Distributed Computing Overview
Fruitiger writes: "Well, P2P / distributed computing is all the rage these days, so if you want a good breakdown of who's doing what when, check out this article at Network World Fusion. Focuses on Porivo Technologies and provides some glimpses of what's to come in the future. An interesting appetizer before Intel's P2P Working Group meeting later this week."
I dunno..something sounds shady about that name....fusion? network? world....weird.
The anti-salmon
Seti has lost a lot of its appeal even to geeks. How well would a non appeal project get users?
Neu
This peer-to-peer networking concept is good, but there seems to be an issue of trust in play.

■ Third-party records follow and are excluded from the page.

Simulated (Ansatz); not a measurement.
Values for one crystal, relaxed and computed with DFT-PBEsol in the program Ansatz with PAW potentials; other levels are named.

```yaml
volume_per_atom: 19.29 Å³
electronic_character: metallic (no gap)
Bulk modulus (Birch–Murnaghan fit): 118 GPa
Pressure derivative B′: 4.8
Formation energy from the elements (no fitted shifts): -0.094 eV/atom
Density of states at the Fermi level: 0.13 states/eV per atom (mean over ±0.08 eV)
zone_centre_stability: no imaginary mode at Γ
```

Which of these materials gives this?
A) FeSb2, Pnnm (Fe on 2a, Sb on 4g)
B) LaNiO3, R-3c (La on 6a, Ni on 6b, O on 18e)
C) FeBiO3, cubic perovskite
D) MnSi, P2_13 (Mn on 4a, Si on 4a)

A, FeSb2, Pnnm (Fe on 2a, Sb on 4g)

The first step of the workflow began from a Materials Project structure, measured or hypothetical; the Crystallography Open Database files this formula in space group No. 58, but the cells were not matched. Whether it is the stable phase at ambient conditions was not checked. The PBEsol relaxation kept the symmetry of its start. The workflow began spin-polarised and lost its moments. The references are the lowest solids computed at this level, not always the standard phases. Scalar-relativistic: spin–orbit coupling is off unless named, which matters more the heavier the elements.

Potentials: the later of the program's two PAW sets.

It's like when you share a bathroom with someone. Generally it's ok to share a toilet, sink, and the same roll of toilet paper (as long as users aren't there at the same time). But you don't want to share your bathroom with some stinky loser. It might lead to your comfortable room with the reading stool looking like a public restroom.
regarding the market...
The concept of sign up for our ISP and get a "free" computer was wildly popular...How about, run our software and get a free computer?
This has MANY advantages, including:
1) It really is free, you don't have to pay for the ISP service (which was more like financing)
2) Parents can get computers just for their kids, and while the kids are in school/asleep the computers can be running various routines and be paying themselves off
In turn, this would help increase the number of people with computers, as poor people wouldn't have to pay for the computer, just not use it all the time...and also in turn, it would increase computer literacy...
I'm also sure geeks/gamers would love this oppurtunity, since its a way to get a powerhouse computer(/computers?) free (or at least relatively cheap)
and that's only the beginning....
I'd like to see how this turns out, and how it gets used/abused...
--------------
Seeing the popularity of projects such as distributed.net's or Seti@Home just goes to show that distributed computing is definitely "in".
I have just one question about this? How well would it work with single processes or is it still limited by the same problems most parallel processing and multi-processing schemes encounter from data dependency?
If someone has found a way to take a single application (that is parallel processing dumb) and get it to run across multiple machines, well, they could be in for some serious cash coming their way.
wolf31o2 Developer, Gentoo Linux Games Team
Instead of purchasing more hardware and software and hiring the IT staff needed to set up and support it, an emerging technology called peer-to-peer (P2P) computing will let users access valuable resources when they aren't being used.
Pardon me, but how do they figure P2P will implement itself? Any new tech needs a human being to set it up, maintain it, format the results and queries and explain the whole thing to the boss. This tech will save money with companies by allowing them to get more computing power for less cash, but the up-keep and back end is still needed. Maybe the figure this will be a nice little project for all those lazy IT folks just lounging around doing nothing...I'm certain the SETI thing isn't running itself......
Porivo's Peer client, which resides on a user's desktop, works with the company's PeerPlane management software, which can reside on a dedicated server.
Great, we all have an extra dedicated server laying around..
Dirty Pirate Hooker
Well, I guess that is one solution to the processors-are-faster-than-the-network problem: Slow the processors down. Seriously, the hole point of distributed computing is to be able to solve large problems quickly. Having a thousand computers running your code doesn't help you when they are running everything inside a Java sandbox -- it will end up slower than a single computer running a C implementation of the code.
Tarsnap: Online backups for the truly paranoid
This sort of thing is very cool, and rather attractive. While I wager it isn't a drop-in solution that suddenly opens up a nirvana of computing, it *is* something that has been predicted (read about it on Slashdot a ways back, anyways), and would be cool to have come around.
Not only does this help average joe user (he can sell his CPU time to people who need to compile something), but think of it in a work place.
Where I work, everyone has a workstation. Problem is, everyone does their CPU-heavy work on a central server. Thus, these workstations are being under utilized. Sun (and a number of people) have this problem addressed halfway.. they have software that queues up tasks, and distributes them to idle CPU's as they free up.
What if we had a sort of "CPU NFS" in a way that individual instructions are handed off to remote machines, rather than entire jobs?
Mm, I want.
Of course, any such idea would be riddled with difficulties (I wager the complications would be like the ones NFS has, only worse), but the idea, again, is attractive.
Is this something Mojonation could expand to? They mention several times that you 'donate cpu cycles', but it never seems to directly state you can sell build time on your machine.
I'd like to see that.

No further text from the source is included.